Sunday, January 12, 2014

Sushi Ota - 11/27/2013

4529 Mission Bay Dr
San Diego, CA 92109
(858) 270-5670

I've long been aware of Sushi Ota and its status as the best sushi in San Diego, but despite that it was hard to find a reason to head down especially with the plethora of top spots in LA. Opened in 1990 by Chef Yukito Ota, the restaurant remains quite popular even with a week's advance notice, we struggled to get reservations at the sushi bar. In the end, we had to take a 5:30 reservation and agree to be out within 2 hours. Wanting to maximize our dining time, we arrived a few minutes early, and were surprised to see a line already forming outside the restaurant.

After making our way through the line we were shown to seats in front of Shige, the executive chef who ended up taking care of us. Chef Ota was working as well and our requests to be seated in front of him were politely refused, apparently the seats are normally reserved for VIPs and regulars.

Hakkaisan Junmai Ginjo
We decided to stick with a consistent solid performer in Hakkaisan. There is definitely some body and viscosity on the mouth but the flavor has a light floral finesse to compliment the rice-y sweetness.

Tako Age
The meal started with delightful fried octopus, packed with brine and savor and heightened with the streak of thick sweet tentsuyu. The accompanying sprouts and asparagus were equally integral, bright and crisp the light vegetal bitterness was an especially poignant contrast to the octopus.

Sashimi - Kampachi, Mirugai, Toro, Uni
Our second course was a platter of pristine raw seafood. The Kampachi had a classic creamy profile with a lingering oiliness. The Mirugai was equally impressive, the dense snappy texture was immensely satisfying as was the consistent even brine. The Toro was pure luxury; smooth, lush and stupendously fatty the tender fish melts in the mouth. Arguably the best of the quartet was the San Dieo Uni. Less common than its much-beloved Santa Barbara cousin, the Ota crew actually prefer the local version and with the cool creamy consistency and perfect sweet-saline balance, I can see why.

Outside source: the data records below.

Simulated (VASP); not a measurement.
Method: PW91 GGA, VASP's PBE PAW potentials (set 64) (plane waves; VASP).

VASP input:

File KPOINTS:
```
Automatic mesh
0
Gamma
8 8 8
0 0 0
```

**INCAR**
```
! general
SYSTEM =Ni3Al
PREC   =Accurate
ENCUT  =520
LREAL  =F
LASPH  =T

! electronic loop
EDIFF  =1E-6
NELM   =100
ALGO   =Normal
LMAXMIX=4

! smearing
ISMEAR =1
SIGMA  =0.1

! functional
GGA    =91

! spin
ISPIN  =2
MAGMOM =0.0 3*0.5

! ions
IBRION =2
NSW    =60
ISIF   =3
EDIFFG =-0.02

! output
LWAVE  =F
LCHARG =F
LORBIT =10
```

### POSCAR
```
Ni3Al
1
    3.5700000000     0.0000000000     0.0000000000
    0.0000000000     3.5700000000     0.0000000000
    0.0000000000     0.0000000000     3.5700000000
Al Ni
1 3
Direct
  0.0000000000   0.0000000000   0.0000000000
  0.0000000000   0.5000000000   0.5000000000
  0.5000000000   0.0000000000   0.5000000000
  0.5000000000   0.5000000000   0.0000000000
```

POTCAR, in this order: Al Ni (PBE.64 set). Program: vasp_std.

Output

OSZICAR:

Zensai - Eggplant, Persimmon, King Mackerel, Lobster, Sea Snail
Another plate of five seasonal treats. The eggplant was surprisingly good soaked with a satisfying umami-laced dashi to compliment. I've never liked persimmon, but I really liked the way the fruit's ripe sweetness was neatly constrained by the fried mochi batter. The baked mackerel was the strongest of the bunch, unabashedly oily and salty with a satisfying savory heft. The lobster had a fantastic smoky sweet char but was a bit overcooked and dry texturally. Lastly the sea snail conveyed a dark dense savor coupled with a bitter earthiness from the snail guts and the accompanying broth captures the interaction perfectly.

Kakiage Tempura
The last of the composed courses was also unfortunately the weakest. The tempura was a mix of shrimp onion and vegetable and while the shrimp kept a firm snappy texture, the overall feel was a little heavy and oily.

Hirame - Halibut
The sushi started out with a fine example of hirame. The fish was snappy and mild, deftly showing the interaction between the tangy ponzu and scallion's zing.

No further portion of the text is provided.